Tuesday, April 28, 2009

Life goes on

Tax season is coming to an end so that means that I don't have to spend so much time in front of the computer with my head buried and nose to the grindstone. I am going back to my old work routine and more fun time spent with the kids. I just hope that the weather changes here soon so that we can get out and enjoy some time together. I feel lucky that the weather has been awful lately as I have been stuck inside working. So I haven't felt like I have missed much.

I took the kids to Northland Village to see "Miss Spider's Sunny Patch". What and experince that was. It felt that there were millions of peole crammed into a couple of square feet of space. But the kids loved it and had fun dancing and singing with Miss Spider. So I guess every once in a while it's worth my discomfort be give them an experience like that.

I was thinking of taking Lolo to Thomas who is rolling into Heritage Park on my birthday, but it is just too much money and I don't even know if that price gets you into the park. And really they don't get much for the money that parents are expected to dole out for this experience. I guess he won't care cause I am not telling him.

My birthday is coming up and I still have no idea what Sean is going to do or IF he is doing anything at all.

Sean is going to be in school here again May 4 for another couple of months. So I am stressed to the max about money as there will be none for 2 months. Well there is EI..but that really doesn't count.

Thursday, April 16, 2009

Rumours

I know a little about them and the effect that they have on people.

Six years ago when I started dating Sean....well let me start farther back. In High School, Sean had this one friend and the 2 of them were pretty inseperable. Now let's fast forward a few years, this friend got married and the twosome became a threesome. All of a sudden things change...normal right? One would think. This couple tried to keep Sean down..ok that's my opinion, but judging from what they did I would say this is a valid opinion.
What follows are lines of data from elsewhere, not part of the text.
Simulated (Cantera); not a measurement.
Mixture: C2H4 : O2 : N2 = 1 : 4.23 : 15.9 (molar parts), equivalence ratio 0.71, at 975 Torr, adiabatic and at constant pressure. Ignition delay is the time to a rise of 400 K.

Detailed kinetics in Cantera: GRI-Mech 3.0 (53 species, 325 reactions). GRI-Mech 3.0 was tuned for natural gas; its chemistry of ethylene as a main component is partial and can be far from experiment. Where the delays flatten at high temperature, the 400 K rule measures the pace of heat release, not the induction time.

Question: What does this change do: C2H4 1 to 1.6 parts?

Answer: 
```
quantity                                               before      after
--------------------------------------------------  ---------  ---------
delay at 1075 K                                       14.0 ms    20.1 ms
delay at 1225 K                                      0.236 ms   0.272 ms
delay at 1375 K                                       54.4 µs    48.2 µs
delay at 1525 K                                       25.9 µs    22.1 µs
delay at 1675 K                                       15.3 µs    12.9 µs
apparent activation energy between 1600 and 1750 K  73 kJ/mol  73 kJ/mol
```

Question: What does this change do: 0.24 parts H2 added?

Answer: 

Ok back to 6 years ago, Sean and I started dating and this couple started spreading rumours about me and how I was doing all these things to Sean and was stopping him from having a relationship with his daughter. Well, Sean didn't listen to them and asked me to marry him, the rumours then got worse and all of a sudden I was no good for him and he should call off his wedding because I was wrecking his relationship with his daughter. According to this couple (now remember they were good "friends" and I thought one was a friend of mine)I had forced him (now if you know Sean you know how riduculous that is since no one can force him to do anything)to do a bunch of things (I won't go into detail as that is not my point in this post).
The wedding day came closer and these "friends" choose to be somewhere else then at the wedding of a very good friend. Which was fine by me since after all that was said about me I really didn't want them there anyway. But it wasn't just about me it was about Sean too and he wanted them there, so for him I was upset by that.
Their friendship was never the same after that and then all of a sudden it seemed to end I never knew why at the time, and have since come to find out (from Sean) why it ended. I won't go into detail about it but the couple started spreading rumours about Sean and something that he supposedly did, but like I said if you KNOW Sean you would know how outrageous that accusation is.
Now my point is that the talk has since died down, but the effect that it has had on Sean is long lasting. He still is upset about it today and I know that he wishes that it never happened. But since we can't go back in time we have to live with the far reaching effects of such hurtful talk.
This action has not just hurt one friendship, it has ended a few others because these other "friends" choose to believe this other "friend" instead of having the nerve to go to Sean and find out what really happened form his mouth and not the rumours that were going around.

Now to the real point of all that....I have an old friend who is going thru something right now. I don't know much of the details, but it is not my place to judge or say things out of turn. If I were to have any questions about what is going on then my responsibility is to ask her about it and not listen to what is being said by other. Isn't that what friendship is all about anyway...being responsible for our actions and not saying things that hurt and destroy?
Rumours hurt and destroy friendships and no matter what people do later, you may just not be able to repair that damage.